Through the late 19th and first
half of the 20th centuries Oman's fortunes declined and the Omanis became
impoverished. During the 1950's the present sultan's father, Sultan Said
bin Tamur, held the country in isolation preventing the development fo
the Omani economy. Fueled by resentment against his harsh regime a rebellion
broke out in the northern mountains which the sultan was only able to
surpress with reluctant British assistance. Trouble erupted again in the
late 1960's as his people again grew weary of his spartan rule. This time
the rebellion centered on the southern province of Dhofar where Marxist
backed forces from neighboring Yemen attempted to annex the southern oil
fields. That was the last straw for the old sultan's western educated
son, Qaboos bin Said, who overthrew his father in a bloodless palace coup.

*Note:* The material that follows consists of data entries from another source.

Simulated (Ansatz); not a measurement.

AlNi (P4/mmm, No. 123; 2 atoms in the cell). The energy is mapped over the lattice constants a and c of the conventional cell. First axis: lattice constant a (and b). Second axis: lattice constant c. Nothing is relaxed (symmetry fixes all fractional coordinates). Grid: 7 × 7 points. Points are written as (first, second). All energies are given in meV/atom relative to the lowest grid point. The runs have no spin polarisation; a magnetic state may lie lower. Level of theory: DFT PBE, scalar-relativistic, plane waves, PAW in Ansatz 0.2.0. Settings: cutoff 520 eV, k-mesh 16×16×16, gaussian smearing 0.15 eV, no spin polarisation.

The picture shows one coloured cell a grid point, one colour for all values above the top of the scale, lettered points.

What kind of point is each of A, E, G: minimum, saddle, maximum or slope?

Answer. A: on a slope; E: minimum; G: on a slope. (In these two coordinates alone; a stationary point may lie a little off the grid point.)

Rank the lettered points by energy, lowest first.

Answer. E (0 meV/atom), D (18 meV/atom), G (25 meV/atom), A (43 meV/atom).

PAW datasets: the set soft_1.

Sultan Qaboos set about rebuilding
the nation from the ground up. With British assistance the rebellion in
the south was quickly brought to a peaceful close. Using Omans's modest
oil revenues the new sultan began laying the foundations of a modern state
establishing national educational, health and government services. Electricity,
water and roads soon began to open up the country encouraging commercial
development, Oman became a founder member of the Gulf Cooperation Council
in 1981 and has played a leading role in regional security issues since
then. Omani soldiers were among those who liberated kuwait in 1991. Sultan
Qaboos has also inaugurated important steps towards democracy while maintaining
his country's unique national culture. He is leading the way in the Arab
world in the field of female equality.